Maison Margiela SS26: Glenn Martens' Ghostly Silhouettes of Seasons Passed
The spirits from his 2025 Artisanal collection are alive and well in his eerie ready-to-wear debut.
Summary
- Glenn Martens debuted his first ready-to-wear collection for Maison Margiela, blending a gothic aesthetic with translucent and distressed garments.
- The collection blends traditional silhouettes with modern elements like plastic finishes and sneakers, incorporating design hallmarks from his couture debut.
Glenn Martens has presented Maison Margiela‘s SS26 ready-to-wear collection at Paris Fashion Week, marking his first ready-to-wear collection for the label. It was July when Martens showcased a strong couture debut for Maison Margiela Artisanal, but in the latest presentation, echoes of that show reverberate in a subdued, spectral form.

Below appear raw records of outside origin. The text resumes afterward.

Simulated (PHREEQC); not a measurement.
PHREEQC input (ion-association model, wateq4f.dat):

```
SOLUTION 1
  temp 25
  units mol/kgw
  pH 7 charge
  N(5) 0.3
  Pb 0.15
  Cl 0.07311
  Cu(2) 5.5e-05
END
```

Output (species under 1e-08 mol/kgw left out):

The show began with a duo of gothic black leather coats, followed by scoop-neck double-breasted vests, both worn without a shirt underneath. The dark theme is lifted by bursts of painted floral, white pull ties, and delicate lace. Garments like knitted sweaters, gowns, and outerwear had a ghostly quality: lightweight and translucent.
A sheer gown was fitted atop a strong blazer, giving the impression of a gray apparition hovering over the runway. And at another dramatic moment, a mock neck bodice was seemingly cast in red plaster, and juxtaposed with a sweet blue floral at the skirt and sleeves. Draped and engineered distortions in the tailoring amplified the eerie effect of consistent mouthpieces, which held each model’s lips ajar. The peeling wallpaper treatments of Martens’ Artisanal line were also resurrected, this time as gown prints with intense draping, and also on a jacket constructed from decaying canvas panels.
In certain looks, austere silhouettes had a monastic sensibility, while others were reminiscent of 19th-century men’s outerwear — all finished with white Margiela ties. Many of these rather traditional-looking garments are immediately subverted by fabric choices such as light-wash denim or plastic finishes. In other instances, sneakers breathe new life into looks, one being a white shirt (subtly evocative of a tuxedo) paired with baggy black pants tucked into silver high-top sneakers. Elsewhere, a black bandage sneaker is paired with deconstructed black trousers and a blue pinstriped blazer.